Matt Hill grew up in the same town as Mike Weir and naturally sees Weir as a mentor. But if there's one aspect of Weir's career that Hill intends to avoid imitating, it's the long, grinding road to the PGA Tour.

Paying your dues? That's so yesterday for the young guns in professional golf.

The PGA Tour and golf worldwide is on a youth kick. As Hill was making his professional debut at the Memorial Tournament in June, 21-year-old Rickie Fowler led after three rounds before slipping to second place on Sunday, for one of five top-10 finishes in his rookie season.

His European equivalent is Northern Ireland's Rory McIlroy, 21, who shot a final round 62 at Quail Hollow to beat Phil Mickelson by four shots earlier this year and tied a major championship record for lowest round in a major with a 63 at the British Open last Thursday.

In Asia, 18-year-old Ryo Ishikawa is already a seven-time winner on the Japanese PGA Tour with a round of 58 to his credit. Louis Oosthuizen, the newly-crowned British Open champion, is just 27.

"We've waited a long time but it's finally happening with the younger guys coming along," Jack Nicklaus said recently. "If you went back five or six years, Tiger was the only one under 30 who was winning at all - and the only player under 30 to have won more than once on the tour. [But]it just feeds itself. Once one of them goes, the others around him think, 'Hey, he's my friend and if he can do it, then I can too'."

That's Hill's approach, and even if this is his first RBC Canadian Open as a professional, he's here to do more than wave a Canadian flag or pick up some experience.

"I feel like my game is good enough to be out here right now," says Hill, the world's No.2-ranked amateur last year, who is playing at St. George's Golf and Country Club this week on a sponsor's exemption.

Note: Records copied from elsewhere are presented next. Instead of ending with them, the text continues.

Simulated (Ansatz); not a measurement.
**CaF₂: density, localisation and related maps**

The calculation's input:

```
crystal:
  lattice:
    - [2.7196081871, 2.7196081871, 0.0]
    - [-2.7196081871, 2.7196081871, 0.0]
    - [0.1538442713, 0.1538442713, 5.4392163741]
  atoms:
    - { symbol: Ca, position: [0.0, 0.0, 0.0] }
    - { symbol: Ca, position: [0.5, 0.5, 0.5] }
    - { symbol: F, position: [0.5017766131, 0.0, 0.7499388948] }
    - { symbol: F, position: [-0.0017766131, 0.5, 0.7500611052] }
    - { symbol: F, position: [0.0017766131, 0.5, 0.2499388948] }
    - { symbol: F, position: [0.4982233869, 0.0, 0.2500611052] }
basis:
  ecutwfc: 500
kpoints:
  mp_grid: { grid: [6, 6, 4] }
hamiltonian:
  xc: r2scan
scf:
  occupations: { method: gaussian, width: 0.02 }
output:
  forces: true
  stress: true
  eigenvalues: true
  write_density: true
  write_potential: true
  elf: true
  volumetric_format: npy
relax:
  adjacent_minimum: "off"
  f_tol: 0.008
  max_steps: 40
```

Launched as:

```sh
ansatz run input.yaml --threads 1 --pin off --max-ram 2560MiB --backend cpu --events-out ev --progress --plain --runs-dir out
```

Hill, of Bright's Grove, Ont., will be taking his first stab at Q-school this fall, but doesn't expect to have to return six times like Weir did.

"I just have to make it happen," says Hill. "I want to be out here as soon as possible."

Golfers not named Woods aren't supposed to win on the PGA Tour until they've been bumped and bruised, the hard lessons paying off as they peak in their thirties. But this year, 10 golfers in their twenties have won already this season, an impressive statistical accomplishment considering only about 35 of the tour's 200-odd active players are in their 20s. Overseas it's a similar story as nine different 20-somethings have wins on major tours worldwide.

Among the twenty-somethings in the field this week are Hunter Mahan, Bill Haas, Kevin Na, Rickey Barnes, Camilo Villegas and Sean O'Hair, who played in the Weir charity event on Monday.

Fowler was expected to come but didn't enter after playing in the British Open last week. His success has inspired Hill, given that he beat Fowler several times during his collegiate career at North Carolina State, where Hill became the first Canadian to win the NCAA championship in 2009.

Theories for the rise of young talent range from a simple cyclical aberration, to expert coaching and skill development. In author Malcom Gladwell's era - 10,000 hours of focused practice as the path to mastery - the mystery of elite performance is less mystifying than in the past. Trial and error is out; a carefully-laid plan is in.

And as always in professional golf, there is the so-called Tiger Effect where the seeds planted by his success are just now being harvested in the form of bigger, stronger players who are comfortable treating golf like a power sport.

There is also a coming generation of players who have grown up watching an athlete in his twenties dominate the sport - Woods was just 21 when he won the Masters in record-setting fashion in 1997. His methodology, including an early exposure to expert golf instruction and a career-long focus on fitness, has become the standard for young players.

"From the standpoint of nutrition, fitness, time management and developing a better golf swing at a younger age, that is definitely going on," says Sean Foley, a Canadian golf instructor who counts 20-something Tour winners Hunter Mahan, Sean O'Hair and Justin Rose among his clients.

While a Canadian hasn't won the national championship since Pat Fletcher in 1954, the likes of Hill and Nick Taylor, who spent 20 weeks as the world's top-ranked amateur in 2009, have benefited from Golf Canada's national player development program. They've had the benefit of playing internationally as members of the Canadian national team and been given early exposure to high performance experts in fitness, sports psychology and coaching.

"When you see guys you've had success against do well out here, it definitely gives you confidence that you can do what they're doing," says Hill. "Golf is a game of confidence and confidence can take you a long way."